David Pearce, head of group training and development at Tenet Group, shares his tips on structuring a CPD training plan and how to keep all the hard work recorded correctly.
From January, continuing professional development (CPD) has changed from a points-based activity to an hours-based one. Advisers are now required to log a minimum of 35 hours annually, 21 of which must be ‘structured’ CPD.
There are three key reasons why advisers undertake CPD. The first is for a firm’s training and competence (T&C) scheme and the second is to maintain an educational status, for designated titles such as a Diploma in Financial Planning for the Chartered Insurance Institute (CII).
The third – and this is where it became mandatory post-Retail Distribution Review – is for their statement of professional standing (SPS).
How to construct a CPD learning programme
So, let’s take a look at what can actually be recorded as CPD. ‘Structured’ CPD must have clear, stated learning objectives and the learning must be capable of lasting for a minimum of 30 minutes. ‘Unstructured’ is any other learning activities that have not been used to meet a specific learning need.
Training courses, workshops, conferences, seminars, webinars and other e-learning activities are all examples of structured CPD. These are particularly useful if they are delivered by an accredited professional body, as the adviser will have security they have fulfilled the relevant criteria.
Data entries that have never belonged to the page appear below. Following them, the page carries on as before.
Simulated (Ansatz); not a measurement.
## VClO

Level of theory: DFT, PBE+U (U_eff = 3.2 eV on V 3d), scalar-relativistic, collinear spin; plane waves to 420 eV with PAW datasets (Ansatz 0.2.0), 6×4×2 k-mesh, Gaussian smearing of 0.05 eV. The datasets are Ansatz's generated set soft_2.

Study hours for any business-related exam can also be logged but the time spent sitting the exam cannot. Technically, studying for an exam could fulfil all CPD hours but advisers will, realistically, need to demonstrate a wider remit than this.
On-the-job training, such as instruction from a subject expert to address a learning need, is applicable, as is the preparation for lecturing or tutoring others, again with clear learning outcomes. Reading – be it the trade press, bulletins, podcasts and so on – can be termed as structured if it has been done to meet a specific learning objective.
Examples here are around learning that is not to meet a specific development need. All general reading to keep up to date with the industry would, therefore, count as unstructured. Delivering training or lectures also counts as unstructured CPD, as does exam moderation work.